That is somewhat of a weakness in general for succinct data structures of this sort, which makes it harder to remove data (much easier to maintain a "deleted set" to go with it, but that has problems with a delete + re-add).

[1] - https://en.wikipedia.org/wiki/GADDAG

chromatin · on Aug 21, 2021

Great article, but should be marked (2015) as it is a bit of a classic ;)

jstgord · on Aug 21, 2021

charming article, as always, from burntsushi.

You may also enjoy his xsv util [ https://github.com/BurntSushi/xsv ] for wrangling large csv files.

mfbx9da4 · on Aug 21, 2021

Interesting that there are so many ways to implement ordered sets and maps. V8 takes a very different approach when implementing ordered sets and maps. It works more like a linked list.

https://itnext.io/v8-deep-dives-understanding-map-internals-...

masklinn · on Aug 21, 2021

> It works more like a linked list.

After looking at it, it doesn't. The "linked list" bit is just that it uses closed addressing (separate chaining), but instead of having a linked list of buckets, all the buckets are part of the array and the links point back into the array.

Raymond Hettinger's naturally ordered hashmap uses a similar "trick" for an open addressed map: a sparse array of hashes, and a separate dense array of actual data.

In both cases, the ordering is preserved through a dense array and the sparse "hash map" indexes into that array, this is as opposed to the older method of ordering (e.g. LinkedHashMap or PHP's own implementation) where the map items would be augmented with a (usually doubly) linked list maintaining the ordering information.
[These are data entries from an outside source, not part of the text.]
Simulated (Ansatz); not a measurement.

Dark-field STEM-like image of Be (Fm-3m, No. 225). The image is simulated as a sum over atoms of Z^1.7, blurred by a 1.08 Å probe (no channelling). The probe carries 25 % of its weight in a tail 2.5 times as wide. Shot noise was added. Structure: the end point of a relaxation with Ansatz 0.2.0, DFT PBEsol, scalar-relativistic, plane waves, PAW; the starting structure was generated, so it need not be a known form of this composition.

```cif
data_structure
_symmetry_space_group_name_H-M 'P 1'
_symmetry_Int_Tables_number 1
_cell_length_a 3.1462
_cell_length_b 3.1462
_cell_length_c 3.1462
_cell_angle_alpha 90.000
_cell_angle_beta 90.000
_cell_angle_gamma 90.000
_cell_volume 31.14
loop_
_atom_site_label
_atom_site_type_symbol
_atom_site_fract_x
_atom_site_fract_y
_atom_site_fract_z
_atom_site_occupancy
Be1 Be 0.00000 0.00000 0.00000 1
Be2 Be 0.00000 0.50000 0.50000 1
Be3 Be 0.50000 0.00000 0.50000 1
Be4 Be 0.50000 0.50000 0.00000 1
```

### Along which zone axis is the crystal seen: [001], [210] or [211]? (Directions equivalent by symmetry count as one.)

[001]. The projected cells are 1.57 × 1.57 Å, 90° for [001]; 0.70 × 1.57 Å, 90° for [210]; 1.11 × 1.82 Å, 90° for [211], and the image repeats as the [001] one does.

Of note: this order version can still be useful if the ordering information can be manipulated, manipulating ordering in the dense-array version would be expensive and convoluted. That's why even though CPython switched to the "hettinger map" back in 3.6 the OrderedDict collection still uses a doubly linked list to maintain its ordering information.

fanf2 · on Aug 21, 2021

Note that there are two different meanings of “ordered” in this context. In an ordered hash map (like PHP, JavaScript, and Python) it means insertion order. But the article is talking about lexicographic order, for which you need a tree structure of some kind (binary tree, btree, trie, or this article’s fst).

seeekr · on Aug 21, 2021

(2015)

afr0ck · on Aug 21, 2021

cool but smthng is telling me I've seen smthng exactly like this before.

dvaun · on Aug 21, 2021

Seems to be quite popular given its 8 total submissions[0] :)

[0]: https://hn.algolia.com/?dateRange=all&page=0&prefix=true&que...

vendiddy · on Aug 21, 2021

Glad it was reposted as I've never seen it before!